Reproducibility & Scalability with PyMC

Hello, PyMC community!

I wanted to share with you my first series ‘Reproducibility & Scalability’ on my personal blog. In four sub-posts I go over:

  1. How I setup my personal projects using Kedro a framework that aims to bring software engineering best practices to data science workflows
  2. How I personally use the ModelBuilder class from pymc-extras to get a PyMC model ready for production use
  3. How I integrate MLFlow into the Kedro workflow and track PyMC experiments
  4. How I set up a Ray cluster and run one PyMC model on many datasets asynchronously and in parallel

link to my blog

I also want to take a moment to express my appreciation to the PyMC community. My entire journey to knowledge-sharing was heavily inspired by @juanitorduz and his incredible blog. I have also been trying to be more involved in the open source community by contributing to the code base and by answering some questions on the discourse (admittedly sometimes giving bad advice…). I really appreciate the patience and kindness that @ricardoV94 @jessegrabowski and @bwengals have given me.

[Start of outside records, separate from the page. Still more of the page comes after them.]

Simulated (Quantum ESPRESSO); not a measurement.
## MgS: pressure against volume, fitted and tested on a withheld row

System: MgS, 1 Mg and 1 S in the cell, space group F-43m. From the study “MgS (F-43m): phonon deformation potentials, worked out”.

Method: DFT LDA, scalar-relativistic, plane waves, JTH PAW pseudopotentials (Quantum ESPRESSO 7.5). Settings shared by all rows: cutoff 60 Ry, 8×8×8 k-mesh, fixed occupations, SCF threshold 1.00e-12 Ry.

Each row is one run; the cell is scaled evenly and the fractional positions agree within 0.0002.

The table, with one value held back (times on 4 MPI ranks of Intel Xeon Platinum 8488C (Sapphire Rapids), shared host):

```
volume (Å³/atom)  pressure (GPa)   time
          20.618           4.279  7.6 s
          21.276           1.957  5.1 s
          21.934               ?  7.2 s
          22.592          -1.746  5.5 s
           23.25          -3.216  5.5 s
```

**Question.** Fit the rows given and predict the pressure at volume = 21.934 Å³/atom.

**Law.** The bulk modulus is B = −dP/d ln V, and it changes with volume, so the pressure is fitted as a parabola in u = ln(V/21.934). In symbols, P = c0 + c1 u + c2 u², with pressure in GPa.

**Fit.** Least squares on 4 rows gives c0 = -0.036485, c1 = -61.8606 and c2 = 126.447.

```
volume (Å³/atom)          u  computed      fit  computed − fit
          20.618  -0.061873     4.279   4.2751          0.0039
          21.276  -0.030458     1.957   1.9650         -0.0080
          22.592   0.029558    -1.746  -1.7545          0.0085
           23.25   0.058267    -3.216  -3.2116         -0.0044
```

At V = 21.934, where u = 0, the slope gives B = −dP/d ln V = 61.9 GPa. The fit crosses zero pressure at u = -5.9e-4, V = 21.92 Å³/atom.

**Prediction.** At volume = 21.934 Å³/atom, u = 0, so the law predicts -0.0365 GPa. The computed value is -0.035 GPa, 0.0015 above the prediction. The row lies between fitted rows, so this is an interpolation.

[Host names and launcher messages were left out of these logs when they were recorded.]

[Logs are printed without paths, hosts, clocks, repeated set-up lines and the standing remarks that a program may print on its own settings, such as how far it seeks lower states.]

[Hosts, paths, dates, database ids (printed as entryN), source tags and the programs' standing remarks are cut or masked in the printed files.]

The PyMC community is truly composed of really awesome people!

Thank you all!
Sincerely,
Jonathan

5 Likes

Thanks for you kind words @Dekermanjian !

Your blog looks really nice! I think a more “mature” version of the model builder can be found in model_builder — Open Source Marketing Analytics Solution . also, there is great MLflow support for PyMC models in mlflow — Open Source Marketing Analytics Solution, thanks to @williambdean (williambdean (Will Dean) · GitHub)

BTW: have you tried any Ray + PyMC integration (just curious)

Thank you @juanitorduz!! That is very cool, I did not know about the model_builder or MLFlow in the PyMC-marketing module. I will definitely check it out!

For the Ray + PyMC, do you mean create a module that handles scaling PyMC on Ray? I have thought about implementing it but right now I would only be able to implement model parallelization because MCMC is inherently sequential. But interestingly I was reading a paper where you can implement data parallelization with MCMC by using the Shepherding distribution and a shorter resource. I was thinking about seeing if I could implement this in PyMC and then connect everything with Ray to allow both model and data parallelization.

1 Like